Russia’s position on Turkish-American withdrawal plan

Russia’s position on Turkish-American withdrawal plan

President Recep Tayyip Erdoğan’s visit today to Moscow comes at a very crucial milestone with regard to Syria. 

Erdoğan’s first meeting with Russian President Vladimir Putin in 2019 will question to what extent Ankara and Moscow will be able to continue their cooperation in Syria amid all these sound and fury over the U.S. plans to withdraw from the country.

The core of the talks will be based on the very recent decision by United States President Donald Trump who ordered the complete pullout of the U.S. troops from Syria.

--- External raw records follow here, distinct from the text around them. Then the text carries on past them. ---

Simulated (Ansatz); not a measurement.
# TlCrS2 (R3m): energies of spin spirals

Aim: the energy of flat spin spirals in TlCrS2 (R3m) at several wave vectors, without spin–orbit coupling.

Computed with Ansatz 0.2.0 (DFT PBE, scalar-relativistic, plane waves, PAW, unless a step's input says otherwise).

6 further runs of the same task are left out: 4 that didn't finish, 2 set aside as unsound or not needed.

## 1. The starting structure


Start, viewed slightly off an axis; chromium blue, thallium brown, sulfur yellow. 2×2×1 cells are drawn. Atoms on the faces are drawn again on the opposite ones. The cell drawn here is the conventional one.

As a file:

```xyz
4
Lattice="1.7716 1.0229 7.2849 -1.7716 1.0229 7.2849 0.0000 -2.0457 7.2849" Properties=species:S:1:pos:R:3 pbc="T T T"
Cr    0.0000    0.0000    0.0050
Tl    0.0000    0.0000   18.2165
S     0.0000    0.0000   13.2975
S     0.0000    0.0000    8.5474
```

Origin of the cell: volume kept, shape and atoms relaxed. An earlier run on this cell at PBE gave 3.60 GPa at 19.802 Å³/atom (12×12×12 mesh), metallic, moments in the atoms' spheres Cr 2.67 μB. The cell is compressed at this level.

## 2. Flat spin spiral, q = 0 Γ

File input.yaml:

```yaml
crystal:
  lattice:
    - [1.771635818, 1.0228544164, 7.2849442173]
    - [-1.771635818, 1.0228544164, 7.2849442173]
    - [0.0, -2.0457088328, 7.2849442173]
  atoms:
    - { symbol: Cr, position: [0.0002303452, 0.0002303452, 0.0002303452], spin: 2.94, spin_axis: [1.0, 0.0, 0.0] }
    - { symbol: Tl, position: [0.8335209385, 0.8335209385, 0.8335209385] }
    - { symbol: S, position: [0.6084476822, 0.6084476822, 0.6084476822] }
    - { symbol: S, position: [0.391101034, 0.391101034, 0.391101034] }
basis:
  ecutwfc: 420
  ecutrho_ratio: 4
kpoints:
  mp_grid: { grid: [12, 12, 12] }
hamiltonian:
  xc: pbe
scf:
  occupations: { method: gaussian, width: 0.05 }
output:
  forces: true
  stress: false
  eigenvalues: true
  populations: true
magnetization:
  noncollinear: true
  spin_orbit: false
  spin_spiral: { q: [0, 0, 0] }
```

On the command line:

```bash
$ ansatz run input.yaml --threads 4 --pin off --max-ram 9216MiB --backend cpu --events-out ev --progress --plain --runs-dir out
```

The Erdoğan-Putin meeting follows the intensified talks between Turkey and the U.S. for a coordinated withdrawal of the latter’s troops so that the process will not pave the way for the resurrection of ISIL in eastern Syria as well as other unwanted developments.

Turkish-American negotiations include setting up a security zone along the Turkish-Syrian border, a measure that can address Ankara’s concerns on the YPG and at the same time can provide a sort of protection to the same group which Ankara recognizes as a terror organization.

Erdoğan and Trump seem to make some progress on said issues, particularly on a buffer zone that stretches 20 miles deep inside Syria as well as on Turkey’s getting control of Manbij district of Syria from the U.S. Still, there are some very important technical and political problems to be resolved before the two countries can conclude a viable plan on the U.S. withdrawal.

However, the very reality of the Syrian theater stipulates a very strong Russian consent before all these Turkish-American plans could be realized.

From Turkey’s perspective, a Russian consent seems to be inevitable given the very delicate balance created in the Syrian theater. Turkey and Russia, co-founders of the Astana Process and brokers of a key bilateral agreement on Idlib, have always been very careful in not treading each other’s interests. To the contrary, they worked together to reduce violence in the entire country and for a political settlement in accordance with the relevant U.N. Security Council resolutions. Neither side wants to see a break in this cooperation.

Plus, Turkey could have staged two main anti-terror operations into Syria to eliminate the presence of ISIL and the YPG along its borders thanks to Russia’s consent. It also had established observations spots inside Idlib and reinforced them lately in line with an agreement with Russia. These make clear that any military action by Turkey inside Syria can hardly be doable without any deal with the Russians.

At this point, crucial questions come to the surface: Will Russia approve a Turkish-American plan to set up a buffer zone, which would require aerial protection of this territory by the U.S.? Or would Russia say “yes” to Turkey’s penetration into the territories to be left by the U.S., like Manbij and military facilities in the east of River Euphrates? What would be the Russian reaction if Turkey, logistically supported by the U.S., engages in a fight against ISIL in southern Syria? And perhaps, most importantly, how will all these will affect Turkish-Russian partnership regarding Syria?

Some pro-government pundits are optimistic that Russia will give a green light to Turkey’s call for setting up a security zone as breaking this partnership will not be to its advantage either. Russia, however, has been very careful in not making comprehensive statements on the matter other than some brief statements by Foreign Minister Sergei Lavrov.

It, of course, wants to see what this plan will look like and hear the objectives first-hand before making its position clear. Today’s meeting will constitute an important venue for Moscow before voicing its own position on everything Turkey and the U.S. have been discussing nearly for more than a month.